Managing Inventory Turnover
Efficient and effective inventory turnover is one of the secrets to improving cash flow and managing inventory investment. Businesses struggle with inventory management. Excess and obsolete inventories represent a major problem for most businesses, large or small. Effective inventory management and measurement is crucial.
First, inventory turnover is defined as the number of times turns over or cycles during the year. It is a measure of how well your inventory is working for you. The higher (or faster cycling) your inventory turns indicates a lower level of inventory investment and a more efficient leveraging of your investment to support your sales level.
Inventory turnover is a ratio of your average cost of sales to average cost of inventory. Cost of sales is used in order to compare inventory cost and not to company profit. Average inventory is a calculated number that should be based on the best possible assumption which is typically the sum of the extension of an item quantity times unit cost. I suggest using direct unit costs to avoid inclusion of allocated overhead.

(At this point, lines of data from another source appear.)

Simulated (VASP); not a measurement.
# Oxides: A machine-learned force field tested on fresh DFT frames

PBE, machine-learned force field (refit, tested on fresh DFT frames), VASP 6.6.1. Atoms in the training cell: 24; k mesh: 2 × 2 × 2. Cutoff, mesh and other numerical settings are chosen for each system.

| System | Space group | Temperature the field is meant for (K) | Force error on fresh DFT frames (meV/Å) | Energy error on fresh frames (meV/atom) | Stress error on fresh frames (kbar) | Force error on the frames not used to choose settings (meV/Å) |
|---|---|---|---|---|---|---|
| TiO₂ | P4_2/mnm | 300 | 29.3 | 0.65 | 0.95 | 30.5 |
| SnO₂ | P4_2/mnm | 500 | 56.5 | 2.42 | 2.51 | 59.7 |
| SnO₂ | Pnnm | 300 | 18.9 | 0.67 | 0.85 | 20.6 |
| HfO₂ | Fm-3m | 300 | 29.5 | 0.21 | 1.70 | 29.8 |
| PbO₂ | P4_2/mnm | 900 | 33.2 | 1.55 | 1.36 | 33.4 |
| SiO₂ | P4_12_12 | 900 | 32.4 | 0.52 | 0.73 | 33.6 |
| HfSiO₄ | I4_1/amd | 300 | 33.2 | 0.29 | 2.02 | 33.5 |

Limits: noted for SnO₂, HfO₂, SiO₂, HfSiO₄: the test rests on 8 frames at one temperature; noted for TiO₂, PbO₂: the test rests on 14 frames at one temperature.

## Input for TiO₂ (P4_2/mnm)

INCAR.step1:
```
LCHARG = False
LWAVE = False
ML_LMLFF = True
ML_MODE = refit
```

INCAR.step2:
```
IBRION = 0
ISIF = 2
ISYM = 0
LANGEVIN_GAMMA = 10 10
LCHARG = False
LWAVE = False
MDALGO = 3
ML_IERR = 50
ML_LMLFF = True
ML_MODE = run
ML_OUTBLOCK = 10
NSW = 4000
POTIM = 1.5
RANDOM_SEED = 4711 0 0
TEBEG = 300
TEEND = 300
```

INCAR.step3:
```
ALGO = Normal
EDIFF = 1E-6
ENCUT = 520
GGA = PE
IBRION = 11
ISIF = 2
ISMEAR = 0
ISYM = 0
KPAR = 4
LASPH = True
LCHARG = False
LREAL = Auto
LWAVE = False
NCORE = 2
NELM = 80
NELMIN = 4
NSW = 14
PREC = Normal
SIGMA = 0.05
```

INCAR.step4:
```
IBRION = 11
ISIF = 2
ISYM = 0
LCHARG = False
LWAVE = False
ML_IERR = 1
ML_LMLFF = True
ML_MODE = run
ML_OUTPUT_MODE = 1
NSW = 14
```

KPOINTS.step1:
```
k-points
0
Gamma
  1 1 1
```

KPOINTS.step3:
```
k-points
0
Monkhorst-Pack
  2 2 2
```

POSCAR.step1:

The formula for the calculation is average cost of sales ÷ average inventory. When making this calculation the most accurate calculation is by using daily values and the next best option is to use monthly average costs and data. Using yearly averages provides least meaningful information.
Measurement should utilize data that includes cost of sales and inventory amounts broken down by product line. This shows what products are not selling so you adjust purchasing decisions or pricing decisions to correct the level of inventory investment.
Vendor relationships can be a major factor in managing inventory investments. This might involve the timing purchase orders or logistics with replenishment of stock. Your strategy might be to have vendors carry your inventory without impacting customer service. This is called vendor managed inventory. Personnel with purchasing responsibility need to understand the objectives for managing inventory investment and the optimum level of inventory by product, parts, or units.
If you can measure inventory turnover, you can more effectively manage it. This requires having the proper technology tools to perform accurate and timely measurement. Accurate sales forecasts combined with perpetual inventory management and customer relations management systems are critical.
Another tool is the ABC inventory approach, which splits inventory into three classes where A items are the highest priority and cost items (10 to 20 percent by number of items and 70 percent of dollar value) and receive more attention. Less focus and attention are given to B and C inventory items. This allows managers to place their focus on the higher dollar areas that matter the most. There are a number of other factors such as economic order quantities (EQO), lead times, inaccurate bills of material, and inaccurate yield quantities which can result in excess inventory.
My recommendation is to place emphasis on managing turnover and measuring it. Constant focus on inventory investment and turnover will produce awareness and lead to action that produce higher inventory turnover, increased cash flow, and reduced investment in inventory.